Challenges: the new development policy in Germany

Development Policy14 Dec 2009Wilfried Steen

The development policy of the new Federal Government is characterized by some remarkable changes.

Even though development policy is the last point in the 130 page declaration of the coalition agreement of the government parties, there do not seem to be great changes in German development policy. The obvious emphasis is placed differently. The new government’s commitment to the Millennium Development Goals (MDGs) was noted with satisfaction, especially by the German non-governmental organization (NGO) community, but it is known from the past that a commitment to the MDGs is often just lip service, and there is no will to implement the ideas and to reach the targets. Also, experts agreed upon the focus on poverty reduction, but the new management raised some serious questions.

New heads of the ministry for Economic Cooperation and Development

The appointment as minister of the political all-rounder Dirk Niebel was surprising for two reasons: firstly, the Federal Democratic Party (FDP) wanted to incorporate this ministry into the Foreign Office, and secondly, there are capable personnel within the ranks of the FDP parliamentary group, in terms of development policy. But this is obviously not crucial in the political business. Similar questions must be asked about the appointment of Mrs Gudrun Kopp as the Parliamentary Secretary of State. She is an outstanding expert in energy issues, but up to now nobody has heard that she is committed to development policy.

For German development policy, this is certainly not an encouraging sign. But there is always the hope that new personnel will learn and discover the outstanding importance of strong development for the future of our planet.

The previous minister, Heidemarie Wieczorek-Zeul, always showed a very thorough knowledge of development issues. She knew all the tricks on the international stage. Especially in international conferences, she proved herself to be an expert and received a lot of recognition for German development policy at the international level. The new Minister of Development, Dirk Niebel, will do well to match with his predecessor and her excellent capabilities.

What should the focus of German development policy be in the future?

We must recognize democracy and the rule of law as central to human development. The new government emphasizes this, but draws few conclusions. However, Niebel has proved himself as a populist with flair, but not as a long-term thinker or development politician.

Fair world trade

Meanwhile, it is common knowledge that fair world trade can do more to combat poverty than many billions of aid.

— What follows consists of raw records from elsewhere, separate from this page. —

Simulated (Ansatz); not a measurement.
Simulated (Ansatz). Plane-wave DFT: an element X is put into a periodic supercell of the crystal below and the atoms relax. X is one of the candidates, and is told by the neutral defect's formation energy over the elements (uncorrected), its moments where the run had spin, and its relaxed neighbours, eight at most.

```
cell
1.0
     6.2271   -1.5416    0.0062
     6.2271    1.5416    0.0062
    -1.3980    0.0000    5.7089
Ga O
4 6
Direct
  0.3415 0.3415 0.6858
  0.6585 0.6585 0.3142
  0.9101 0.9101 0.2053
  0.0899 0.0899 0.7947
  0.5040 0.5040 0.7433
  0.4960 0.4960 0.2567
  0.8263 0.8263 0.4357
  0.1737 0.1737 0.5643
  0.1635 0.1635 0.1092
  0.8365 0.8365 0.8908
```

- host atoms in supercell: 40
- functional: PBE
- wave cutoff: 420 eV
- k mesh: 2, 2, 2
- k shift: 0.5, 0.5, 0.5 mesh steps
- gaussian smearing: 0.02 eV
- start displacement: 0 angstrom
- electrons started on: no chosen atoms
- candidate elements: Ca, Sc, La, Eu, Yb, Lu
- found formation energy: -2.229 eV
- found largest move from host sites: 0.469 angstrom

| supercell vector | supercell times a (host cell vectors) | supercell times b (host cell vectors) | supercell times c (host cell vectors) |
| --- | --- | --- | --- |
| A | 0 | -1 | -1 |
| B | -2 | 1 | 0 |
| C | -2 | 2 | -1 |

It is striking that, although in some parts of the coalition treaty of coherent speech, an integral development policy for the German Government is not already visible. Developmental problems such as the free trade policy of the World Trade Organization, which led to a massive loss of jobs globally, are not mentioned. It is not evident that the new government wants to promote an equitable world trade. Trade policy should not lead to an increased competition for ever-decreasing wages in Germany and worldwide. The labour and human rights situation must be improved globally.

Peace building

Peace is the most important precondition for development worldwide. Without peace, all efforts to implement human development will fail. For instance, the hopeless situation in the Horn of Africa causes a lot of trouble. Multitudes of refugees overflow into southern Europe; more than half of the illegal migrants arriving by boat in Malta are young people from Somalia and Eritrea. You can’t stop this army of messengers of poverty and civil war. Simply discussing how to protect Europe from illegal migrants will not be enough. We urgently need a plan to give those people in serious trouble a real chance for a decent life – under the obedience of human rights – in their own country.


The international climate conference in Copenhagen brings an inflation of words and vocal declarations. Meanwhile, the knowledge has spread that concern about climate change is not only the concern of green environmentalists and cranks, but a necessity for the survival of our common world.

Above all, it is important that the countries make measurable pledges.

A draft text written by Denmark, the summit hosts, says the world should agree to halve greenhouse gas emissions by 2050 from 1990 levels as part of a UN climate pact. More and more states have overcome their hesitation and announced clear measures. For example, Singapore wants to cut carbon pollution by 16% versus projected business-as-usual levels by 2020. China pledges to reduce its carbon intensity (the amount of carbon dioxide emitted for each unit of GDP) by 40-45% percent by 2020, compared with 2005 levels. For China, this target is voluntary. India has revealed a target to cut its carbon intensity by 24% by 2020 compared with 2005 levels. These are no more than first steps, however, and far from sufficient.

After the conference, we will have to look at what is implemented. In many cases, funds have already been allocated, and have been repeatedly mentioned in the balance sheets. The federal government of Germany must commit to a legally-binding agreement on the climate. The industrial countries, which are the main causers of climate change, must support poor countries in the world through climate-friendly development; that is, contribute to enabling developing countries to invest in new, renewable energy sources and not put their money into outdated technologies.

I am aware that my brief contribution here is incomplete in all measures. My purpose is just to discuss some aspects of the current debate. NGOs such as the Church Development Service (Evangelischer Entwicklungsdienst) struggle to raise interest among the public and the church in these crucial themes. There are a lot of deaf ears around us, but a rising number of people accept that there must be more awareness in our society to make our world sustainable.